The cards that definitely show more interest are Blood Moon, Iron Thorns, Enhanced Hammer's reprint, and Unfair Stamp.
Enhanced Hammer is pretty straightforward in that you run it to get rid of Gift Energy or Mist Energy mainly. This will likely replace Temple of Sinnoh in any deck that was running it, namely in Roaring Moon decks that get better mileage out of an item for Pokestop.
Blood Moon, on paper, should be a powerful attacker in most cases. 260 HP and an efficient attack for 240 hits really, really well into other basic ex's. Fighting being a terrible type right now only cements it having a great weakness as well. Unlike Radiant Charizard, this doesn't require any specific type of energy.
Then, you remember that the format is highly centric around a 330 HP behemoth. This is unfortunately where it falls short.

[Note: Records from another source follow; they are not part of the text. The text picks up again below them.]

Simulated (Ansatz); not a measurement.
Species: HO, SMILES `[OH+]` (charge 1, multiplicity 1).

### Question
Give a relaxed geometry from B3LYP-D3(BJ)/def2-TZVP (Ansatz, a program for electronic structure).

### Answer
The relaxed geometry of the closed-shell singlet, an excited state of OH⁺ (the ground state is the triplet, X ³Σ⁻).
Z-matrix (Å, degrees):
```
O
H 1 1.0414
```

Radiant Charizard's success right now comes from it being that powerful a hit on a 1-prize attacker. A 2-prizer doing this right now is gonna result in it getting rolled over almost just as easy without a dedicated tool to make Blood Moon's HP 310 or 360 to have a better chance at living, or a specific reason to hit 240 for 0-1 energy. I feel like it will have its time way more as a splashable attacker in a later format that isn't as driven by a need to constantly keep up against Charizard ex (both Blood Moon keeping up, and other decks keeping up) and that its best use case right now is as an attacker in Pidgeot Control where its bulk can shine. Maybe we'll also see a Lost Box build running it due to how crippling Radiant Charizard is for the design of a Lost Box deck overall, despite what Sablezard can do. Even then, there's still a few options Blood Moon is competing against for a role in Lost Box. Forretress is a neat and fun idea, but that deck has fundamental problems competitively.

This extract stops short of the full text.